Ian:
Here are some examples;
I actually remember Dick Wilson. He was the absolute favorite architect of my Dad's and that whole group in South Florida around Gulf Stream and Seminole back in those days. Dick Wilson really was an alcoholic. Those guys would go out drinking together and they sure did get knee-walking drunk. A lot of them were alcoholics, including my Dad.
Dad played golf most every day in the winter in Florida with Tommy Armour. Armour didn't drive a car and Dad would pick him up every morning around 11am (Armour lived right down the street). They'd generally go out to the Delray Beach CC where they had something of a "THRONE" for Armour to sit on.
Armour would sit on his throne and tell stories and hold court while he drank gin bucks and then they all had lunch.
Dad said Armour would have thirteen gin bucks in that session every day, no more and no less, and then they'd go play golf. There was a drink stand at the 14th, I think, and Armour would stop there and have a couple more gin bucks. Depending on how he felt he would either play in or stop right there.
Then Dad would drive him home and his wife would cook him a nice dinner and he would go to bed---eg no more drinks.
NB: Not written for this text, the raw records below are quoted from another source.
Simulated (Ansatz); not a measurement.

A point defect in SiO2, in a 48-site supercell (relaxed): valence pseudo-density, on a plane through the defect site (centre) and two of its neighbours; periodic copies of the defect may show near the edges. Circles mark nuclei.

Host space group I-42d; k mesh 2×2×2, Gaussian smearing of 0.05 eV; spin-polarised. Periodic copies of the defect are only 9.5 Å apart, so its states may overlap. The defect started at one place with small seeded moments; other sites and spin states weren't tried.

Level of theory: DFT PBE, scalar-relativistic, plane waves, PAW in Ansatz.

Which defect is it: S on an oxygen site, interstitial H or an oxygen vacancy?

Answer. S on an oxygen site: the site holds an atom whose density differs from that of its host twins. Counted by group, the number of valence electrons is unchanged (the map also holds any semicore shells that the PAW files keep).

Well, Dad and his buddies, including guys like Dick Wilson would go out, mostly down to what was called The Patio in Delray and really do some drinking.
The next day Dad might pick up Armour with a hangover and on the way to the golf course Dad said Armour would regularly launch into him with this admonition:
"Jimmy, how many times am I going to have to tell you that you aren't gonna win a battle against John Barleycorn?"
And Dad would say:
"But Tommy, look at what you........"
Ian, nobody I know today drinks anything like those guys did back then, not even close. Of course there were some lives cut short and ruined by it.
Could they be more creative because of it? That would be very hard to answer.
If those guys back then were more creative or seemed to be than most today something tells me one reason was there just weren't so many people back then to tell them what they could or couldn't do, as there are today.